Just Stop Oil activists await ruling in Silverstone convictions appeal
The five protesters were found guilty of causing a public nuisance amid a track invasion at the Formula One location.
Five Just Stop Oil activists who disrupted the 2022 British Grand Prix must wait to discover if they have successfully challenged their convictions over the protest at the Court of Appeal.
Alasdair Gibson and Louis McKechnie, both 23, David Baldwin, 48, Emily Brocklebank, 26, and 30-year-old Joshua Smith were found guilty of risking “serious harm” to drivers and race marshals during a track invasion.
At an appeal hearing on Wednesday, the group’s lawyers argued their convictions were “unsafe”.
Lord Justice Holroyde, who heard the appeals alongside Mr Justice Griffiths and Judge Nicholas Dean, said the judges would give their written ruling at a later date.
Jurors at Northampton Crown Court convicted the group in February last year after being shown footage of some sitting on and being dragged off the circuit at Silverstone as two Formula One cars passed close by.
The activists all denied causing a public nuisance at the July 2022 race in Northamptonshire, claiming the protest had followed a “meticulous” safety plan.
Prosecutors argued protesters had clearly caused an immediate risk of serious harm to drivers and race marshals by sitting “in the face” of fast-moving vehicles.
Baldwin, Gibson and Smith were handed 12-month community orders by Mr Justice Garnham in March last year.
McKechnie and Brocklebank – who have a joint previous conviction for glueing themselves to the frame of a £70 million Van Gogh painting days before the F1 protest – were given suspended prison sentences of 12 months and six months respectively, both suspended for two years.
At the hearing in London, the protesters’ lawyers argued that only a “handful” of individuals were potentially put at risk by their actions, which did not amount to an impact on “a section of the public” as required by the public nuisance offence.

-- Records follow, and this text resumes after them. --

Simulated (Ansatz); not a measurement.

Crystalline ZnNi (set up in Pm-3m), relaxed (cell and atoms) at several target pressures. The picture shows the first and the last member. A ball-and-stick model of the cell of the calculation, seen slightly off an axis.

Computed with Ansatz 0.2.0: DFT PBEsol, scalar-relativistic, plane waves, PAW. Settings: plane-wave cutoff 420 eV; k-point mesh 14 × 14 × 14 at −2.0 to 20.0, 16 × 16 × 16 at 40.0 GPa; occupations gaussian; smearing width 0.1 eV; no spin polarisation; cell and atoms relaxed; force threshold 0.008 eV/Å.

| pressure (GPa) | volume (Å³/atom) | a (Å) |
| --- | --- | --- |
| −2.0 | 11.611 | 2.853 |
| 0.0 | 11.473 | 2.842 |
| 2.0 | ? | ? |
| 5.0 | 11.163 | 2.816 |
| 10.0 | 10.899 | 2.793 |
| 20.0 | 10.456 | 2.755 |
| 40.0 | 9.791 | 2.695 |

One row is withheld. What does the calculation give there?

Nadesh Karu, representing Smith and Brocklebank, said Silverstone’s Wellington Straight, where the track invasion took place, was not open to the public.
The barrister said the cases were “fundamentally different to a protest that takes place on a public highway”, adding that prosecutors accepted the 115,000 spectators were not at risk of serious harm.
Race marshals were also not at risk of harm because they were not allowed to enter the track before it was safe to do so, the court was told.
Mr Karu said the track protest took place after the majority of cars had already passed by amid a red flag signalling drivers to slow down and head to the pit lane because of an earlier racing incident.
Simon Jones, for the Crown Prosecution Service, told the court that Mr Justice Garnham had properly rejected the protesters’ mid-trial argument that there was “no case to answer”.
“From the moment each individual jumped the first fence they were going into a dangerous prohibited area,” he said.
“There were clearly sections of the public who were at risk.”
Brocklebank, of Yeadon, Leeds; Gibson, from Aberdeen; McKechnie, from Manchester; and Smith, from Lees in Oldham, went on to the race circuit during the protest.
Baldwin, of Stonesfield, Oxfordshire, who was the only member of the five to attend court on Wednesday, was found in a car park along with glue, cable ties and a Just Stop Oil banner and was said by prosecutors to have been “in it together” with his co-defendants.
His barrister Rabah Kherbane argued that he did not assist or encourage the other activists in getting onto the track.
At the trial jurors were shown personal video statements from the defendants recorded a day before the protest, including a claim that the world is “being destroyed for the benefit of a few people”.
The court was told that the protest action was designed to draw media attention to Just Stop Oil’s call for the Government to halt new fossil fuel extraction licences.
Bethany Mogie, from St Albans, aged 40 when convicted alongside the other protesters, withdrew her appeal before Wednesday’s hearing.
Lord Justice Holroyde said judges need to reflect on legal arguments, adding that the cases took the court into “new territory” over the interpretation of the Police, Crime, Sentencing and Courts Act 2022.